An extension of this post :

   https://bitcointalk.org/index.php?topic=1833391.msg18247163#msg18247163

Rather than change the core client, I have an extension of the method detailed above.  What about having a PKI (public key infrastructure) transaction pool?  PKI TxnPool.

The goal is to ensure that only miners that meet your user requirements can include your txns in a block.  The desire is to de-incentivize miners that are attacking the network, and that there is a clear path between nodes and miners for transactions that are validated.  This might not be able to stop a 51% attack, but it might be able to stop miner centralization occurring in the first place.

PKI txnpool.

Setup :
Miner creates prv/pub key pair.  Miner publishes pub key.  Could be anywhere.  Miner creates black-list of nodes (empty).  Pseudonymous.  Miners signs black-list with priv-key.

Node creates prv/pub key pair.   Pseudonymous. Node creates white-list miners using pub keys of miners.

Adding txns to PKI txnpool.

Node reads node mempool for new txn.  Node validates txn.  Node creates hash of txn.  Node encrypts txn using pub-keys of all miners in white-list.  Node signs encrypted txn.  Node creates txn-relay-file with : hash of txn, Node pubkey, Signature, list of white-listed miners, encrypted txn.  Node adds encrypted txn to PKI txnpool for relay.
   
We now have a txn that has been validated, with a node identifier, and a white-list of miners that can include their txn on the block-chain.

PKI txnpool relay.

Node peers with other node.  Nodes exchange pubkeys.  Nodes exchange miner black-lists with version numbers greater than on node.  Miner validates signature of miner black-list.  Node black-lists Node that has incorrectly signed miner black-list.  If valid continue, if not, cancel peer connection.  Nodes remove txns from PKI txnpool that are signed by black-listed nodes.  Nodes create exchange white-list, removing a miner from the white-list if it is in the miner black-list.  Nodes exchange curated miner white-lists. Nodes exchange txns that meet node white-list requirements.

PKI txnpool removing txns that have been included in blocks or are too old.
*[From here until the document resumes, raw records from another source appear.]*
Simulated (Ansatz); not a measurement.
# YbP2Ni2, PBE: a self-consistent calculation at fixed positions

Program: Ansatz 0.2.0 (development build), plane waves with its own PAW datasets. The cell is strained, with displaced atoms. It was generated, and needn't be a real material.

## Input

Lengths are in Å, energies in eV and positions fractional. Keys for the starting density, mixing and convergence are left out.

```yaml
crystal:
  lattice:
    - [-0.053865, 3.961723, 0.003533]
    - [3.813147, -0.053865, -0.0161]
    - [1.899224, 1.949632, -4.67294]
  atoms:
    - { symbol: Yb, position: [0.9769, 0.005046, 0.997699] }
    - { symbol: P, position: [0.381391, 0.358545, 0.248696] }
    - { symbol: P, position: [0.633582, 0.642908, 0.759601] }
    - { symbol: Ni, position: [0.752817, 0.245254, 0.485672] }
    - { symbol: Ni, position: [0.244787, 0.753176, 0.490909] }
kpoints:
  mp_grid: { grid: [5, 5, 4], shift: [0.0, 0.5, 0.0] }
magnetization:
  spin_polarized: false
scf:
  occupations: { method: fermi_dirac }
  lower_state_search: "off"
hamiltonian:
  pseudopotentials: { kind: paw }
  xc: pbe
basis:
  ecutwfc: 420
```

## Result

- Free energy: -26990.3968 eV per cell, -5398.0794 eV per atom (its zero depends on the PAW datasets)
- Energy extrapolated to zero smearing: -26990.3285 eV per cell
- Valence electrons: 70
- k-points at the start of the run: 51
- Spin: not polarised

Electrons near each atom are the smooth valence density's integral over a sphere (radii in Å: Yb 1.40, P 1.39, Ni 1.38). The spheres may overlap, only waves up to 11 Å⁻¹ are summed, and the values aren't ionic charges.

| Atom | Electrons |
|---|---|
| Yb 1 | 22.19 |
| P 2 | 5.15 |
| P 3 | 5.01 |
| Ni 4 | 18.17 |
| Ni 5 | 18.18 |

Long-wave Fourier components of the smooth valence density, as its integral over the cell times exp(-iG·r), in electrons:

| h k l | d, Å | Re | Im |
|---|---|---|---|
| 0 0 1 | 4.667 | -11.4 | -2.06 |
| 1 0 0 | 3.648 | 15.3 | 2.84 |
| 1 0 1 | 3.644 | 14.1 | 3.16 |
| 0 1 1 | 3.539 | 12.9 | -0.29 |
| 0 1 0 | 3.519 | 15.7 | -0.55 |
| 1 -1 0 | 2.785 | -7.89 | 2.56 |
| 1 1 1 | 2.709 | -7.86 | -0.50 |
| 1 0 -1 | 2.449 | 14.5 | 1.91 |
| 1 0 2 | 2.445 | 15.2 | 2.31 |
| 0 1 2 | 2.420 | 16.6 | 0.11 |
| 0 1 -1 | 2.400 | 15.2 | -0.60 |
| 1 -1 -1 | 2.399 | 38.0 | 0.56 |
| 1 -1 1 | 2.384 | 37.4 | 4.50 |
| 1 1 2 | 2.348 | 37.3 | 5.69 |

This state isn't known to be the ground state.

Node gets new block.  Node creates hash of each txn in block.  Node removes from PKI txnpool that have duplicate hash.  Node removes from  PKI txnpool txns that are >cfg time from adding to local pool.

Miners use PKI txnpool to get txns.

Miner queries PKI txnpool.  Miner node sets white-list to only that miner.  It doesn't matter if they have more, they just won't be able to decrypt txns that they don't have the privkey for.  Miner uses privkey to decrypt txn.  Miner node validates txn.  If txn is invalid, add node that created txn to miner black-list.  Miner updates and signs black-list.  Miner replicates new miner-black-list to peer nodes.


Through this, PKI txnpool nodes work in an independent pool from bitcoin.   Nodes must ensure they create valid transactions, or they will be black-listed by any miner that opens a txn they created, and determine it is invalid, and the txns they create won't replicated. Miners can only decrypt transactions that have been encrypted using their pubkey.  This solution should allow users to select from a group of miners, and by extension, de-select miners that don't meet their requirements.  This provides a user and miner controlled tool to route-around malicious miners and nodes.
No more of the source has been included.